IRS announces new steps to combat abusive use of partnerships; agency’s focus intensifies as new guidance closes loopholes worth tens of billions
New IRS teams being established; new guidance designed to stop partnerships from using sophisticated tax-free transactions that lack economic substance
IR-2024-166, June 17, 2024
WASHINGTON — As part of ongoing efforts to focus more attention on high-income compliance issues, the Internal Revenue Service announced today a new series of steps to combat abusive partnership transactions that allow wealthy taxpayers to avoid paying what they owe.
IRS compliance work continues to accelerate in this complex area of law following Inflation Reduction Act funding. As part of this, the agency is announcing a new dedicated group in the Office of Chief Counsel specifically focused on developing guidance on partnerships, including closing loopholes. The office will work closely with a new pass-through work group being established in the IRS Large Business and International division that will be formally established this fall.
The IRS and the Department of the Treasury today also issued three pieces of guidance focused on partnerships following discoveries by IRS audit teams. Currently, the IRS has tens of billions of dollars of deductions claimed in these transactions under audit.
The new guidance is designed to stop the use of “basis shifting” transactions that use related-party partnerships to avoid taxes. In these complex moves, high-income taxpayers and corporations strip basis from assets they own where the basis is not generating tax benefits and then move the basis to assets they own where it will generate tax benefits without causing any meaningful change to the economics of their businesses. These basis shifting transactions allow closely related parties to avoid taxes.
Treasury estimates these abusive transactions, which cut across a wide variety of industries and individuals, could potentially cost taxpayers more than $50 billion over a 10-year period.
“This announcement signals the IRS is accelerating our work in the partnership arena, which has been overlooked for more than a decade and allowed tax abuse to go on for far too long,” said IRS Commissioner Danny Werfel. “We are building teams and adding expertise inside the agency so we can reverse long-term compliance declines that have allowed high-income taxpayers and corporations to hide behind complexity to avoid paying taxes. Billions are at stake here.”

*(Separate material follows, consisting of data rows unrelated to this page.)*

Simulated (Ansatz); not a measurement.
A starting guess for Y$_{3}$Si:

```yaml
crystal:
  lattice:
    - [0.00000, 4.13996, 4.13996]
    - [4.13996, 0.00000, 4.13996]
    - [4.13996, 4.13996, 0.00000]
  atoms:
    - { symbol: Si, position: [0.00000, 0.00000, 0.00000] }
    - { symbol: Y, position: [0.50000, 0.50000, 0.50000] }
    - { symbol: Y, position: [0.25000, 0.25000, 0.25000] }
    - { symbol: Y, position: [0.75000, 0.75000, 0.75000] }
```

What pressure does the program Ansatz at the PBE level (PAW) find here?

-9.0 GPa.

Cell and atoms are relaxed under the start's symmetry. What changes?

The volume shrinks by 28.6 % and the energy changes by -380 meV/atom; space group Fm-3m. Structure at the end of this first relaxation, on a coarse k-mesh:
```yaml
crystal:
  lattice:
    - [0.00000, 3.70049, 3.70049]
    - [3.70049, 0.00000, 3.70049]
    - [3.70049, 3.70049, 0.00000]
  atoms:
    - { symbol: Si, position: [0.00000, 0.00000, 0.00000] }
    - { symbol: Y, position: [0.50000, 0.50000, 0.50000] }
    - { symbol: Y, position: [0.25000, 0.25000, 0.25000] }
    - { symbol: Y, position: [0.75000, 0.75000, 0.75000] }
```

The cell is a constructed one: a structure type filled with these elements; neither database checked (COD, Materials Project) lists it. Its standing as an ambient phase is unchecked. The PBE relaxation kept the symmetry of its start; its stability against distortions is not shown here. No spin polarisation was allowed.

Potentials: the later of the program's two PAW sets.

Using IRA funds, the IRS is increasing audits on complex partnerships, and the issues covered in this guidance will emerge as an important focus area.
The IRS is looking at these issues in current audits and will equip examiners to identify these issues on other partnership returns identified for examination as part of either the Large Partnership Compliance (LPC) program, partnership audit campaigns or other selection methods.
In addition, the new guidance provides greater clarity to taxpayers and examiners. And when final regulations are issued, the increased reporting requirements under the Transactions of Interest (TOI) announced today would give the IRS greater awareness of these arrangements, which are difficult to identify from the face of the tax return.
Werfel noted the guidance today is another sign that IRS compliance activity involving partnerships is accelerating and is needed given indications that marketing to promote basis-shifting transactions is increasing.
“In essence, basis shifting amounts to a shell game where sophisticated tax maneuvers take place by shifting the basis of assets between closely related entities, ultimately allowing these complex partnership arrangements to hide from a tax bill,” Werfel said. “These complicated maneuvers take time and resources for the IRS to uncover. The new guidance is aimed at telling promoters that the IRS considers these transactions inappropriate, and we are bringing new Inflation Reduction Act resources into play to beef up our compliance work in the overlooked partnerships and pass-throughs area.”
Partnerships are part of a category of pass-through organizations under the federal tax code. Pass-throughs include entities such as partnerships and S-corporations. These groups are not subject to the corporate income tax; instead, income is “passed through” onto the income tax returns of the individual or corporate owners and taxed at their income tax rates. Partnerships and other pass-throughs are frequently used by higher-income groups and can be complex tax arrangements.
During the past decade, IRS budget cuts have made it harder for the agency to focus compliance resources on partnerships. Tax filings from pass-through businesses with more than $10 million in assets jumped to nearly 300,000 filings in 2019, 70% more than 2010. At the same time, audit rates fell from 3.8% in 2010 to 0.1% in 2019.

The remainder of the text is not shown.